Ferentz is OK granting the players’ wishes to keep things unannounced.

“My obligation is more to our players than it is to our fans,” Ferentz said. “I love our fans. I’m not trying to be disrespectful there, but if players have requests, I try to honor them, if they’re reasonable. Not all requests, obviously. No, you can’t have ice cream every night, I’m sorry.”

— Safety Noah Clayberg has left the program. The Pella native came in as a grayshirt, which is a freshman paying his own way and not being part of the team until the second semester of his freshman year. You probably won’t see Iowa go the grayshirt route much anymore.

“He’s a tremendous young guy and kind of made me rethink whatever we call it the gray-shirt thing, like I’m not so sure that’s a great deal,” Ferentz said. “I think it’s better for players to come in be in the flow of things instead of having to be outside looking in, I’m not so sure that’s a great idea. Other people have probably done better with it, but there’s something about being part of a team.”

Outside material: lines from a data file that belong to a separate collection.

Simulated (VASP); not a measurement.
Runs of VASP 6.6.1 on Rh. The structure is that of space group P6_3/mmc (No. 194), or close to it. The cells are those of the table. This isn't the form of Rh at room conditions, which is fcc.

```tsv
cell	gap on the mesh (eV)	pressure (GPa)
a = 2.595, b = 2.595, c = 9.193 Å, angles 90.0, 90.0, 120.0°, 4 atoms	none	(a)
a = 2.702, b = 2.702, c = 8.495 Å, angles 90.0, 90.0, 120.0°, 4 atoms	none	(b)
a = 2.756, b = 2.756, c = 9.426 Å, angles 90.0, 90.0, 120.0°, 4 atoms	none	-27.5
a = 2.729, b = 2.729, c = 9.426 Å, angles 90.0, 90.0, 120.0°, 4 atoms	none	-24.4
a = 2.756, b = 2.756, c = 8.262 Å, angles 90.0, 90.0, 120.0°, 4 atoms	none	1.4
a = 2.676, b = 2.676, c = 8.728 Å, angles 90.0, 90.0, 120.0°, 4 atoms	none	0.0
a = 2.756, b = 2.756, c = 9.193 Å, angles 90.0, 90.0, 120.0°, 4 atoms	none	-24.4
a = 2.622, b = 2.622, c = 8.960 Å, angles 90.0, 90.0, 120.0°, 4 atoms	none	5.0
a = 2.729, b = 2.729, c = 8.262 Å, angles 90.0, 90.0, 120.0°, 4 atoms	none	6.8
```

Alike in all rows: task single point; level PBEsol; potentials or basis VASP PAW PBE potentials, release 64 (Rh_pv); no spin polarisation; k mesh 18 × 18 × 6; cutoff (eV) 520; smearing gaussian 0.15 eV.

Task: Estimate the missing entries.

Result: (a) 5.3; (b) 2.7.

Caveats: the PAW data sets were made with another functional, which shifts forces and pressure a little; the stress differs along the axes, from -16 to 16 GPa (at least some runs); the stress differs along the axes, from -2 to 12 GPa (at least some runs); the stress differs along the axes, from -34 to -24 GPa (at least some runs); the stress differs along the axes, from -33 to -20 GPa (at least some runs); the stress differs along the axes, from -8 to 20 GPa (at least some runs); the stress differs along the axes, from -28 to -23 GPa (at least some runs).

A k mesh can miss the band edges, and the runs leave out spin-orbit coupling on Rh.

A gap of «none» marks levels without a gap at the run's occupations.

— Iowa’s 2018 recruiting class is now up to 19 with the addition of wide receiver Nico Ragaini (6-0, 190). Ragaini had offers from Boston College and Yale.


Ragaini attended Notre Dame High School in West Haven, Conn., and then spent last year in prep school at Avon Old Farms (Conn.). He will enroll this semester, which begins Jan. 16.

Ferentz said Iowa will still be out for prospects through the second signing period, which begins Feb. 7.

“I think we’ve got a decent pool right now of guys we’re looking at,” Ferentz said. “I would imagine over the next two weeks might come up on some other stuff that might be interesting to consider. And there are a couple of positions we still need to address and then I think the other thing we need to do as a staff is to make sure that we’re kind of like the draft, sometimes who is the best guy available?”

For reference, Ferentz would rather see the early signing period in August and not December, with the visits rolling through during the month of June.